The Road to Humla
Just as Karel Hynek Mácha's poem Máj belongs on the compulsory reading list for high school, the Humla Karnali should belong to the compulsory list of rivers for lovers of expedition paddling. Though I had always heard this, I thought the Humla was a mega-long river with only a few rapids and many valleys, accessible only by an expensive plane ride. It turns out I had the Humla classified quite wrong.
Our expedition begins in Kathmandu, where I meet Vojta. While we wait for the rest of our team to arrive, we do a warm-up tour, paddling the Balefi, Bhote Kosi, Tambo Kosi, and Marsyandi rivers. Only after 10 days, instead of the other three expedition members, only Bouzíno arrived. Suddenly, we were left with only three people. On a river like the Humla, I would recommend a minimum of four people, but I guess three is better than two.

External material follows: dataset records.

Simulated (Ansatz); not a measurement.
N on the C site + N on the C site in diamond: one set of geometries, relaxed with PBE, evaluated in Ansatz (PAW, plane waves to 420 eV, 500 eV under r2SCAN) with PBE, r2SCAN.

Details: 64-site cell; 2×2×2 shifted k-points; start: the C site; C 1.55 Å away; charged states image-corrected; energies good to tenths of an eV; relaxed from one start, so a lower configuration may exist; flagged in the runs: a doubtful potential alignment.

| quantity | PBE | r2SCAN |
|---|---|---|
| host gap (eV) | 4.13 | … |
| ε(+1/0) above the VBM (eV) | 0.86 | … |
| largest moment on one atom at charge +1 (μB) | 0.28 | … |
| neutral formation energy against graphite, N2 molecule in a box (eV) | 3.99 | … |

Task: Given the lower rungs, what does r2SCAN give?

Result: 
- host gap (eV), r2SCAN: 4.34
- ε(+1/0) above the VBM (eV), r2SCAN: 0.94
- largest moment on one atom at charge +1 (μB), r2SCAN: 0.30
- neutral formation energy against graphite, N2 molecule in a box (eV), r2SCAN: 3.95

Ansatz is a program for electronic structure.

According to the Nepalese, the Karnali River has three sources. The largest is the Humla Karnali, followed by the smaller Mughu Karnali, and the smallest, the Lochi Karnali. The Humla also enters the highest, making it the most traditional path to paddle the river from its “source.” It starts in Tibet near the sacred Mount Kailash, but can only be accessed in Nepal, a few kilometers above Simikot, a town to which there is no road. The upper gorges are passable at their lowest flows, typically during winter or very early in the spring. We planned our trip to Humla around the classic time, the second half of November. However, changes in weatherpatterns have extended the monsoon season by more than a month. This meant beautiful water conditions on many rivers but a high level on the Humla.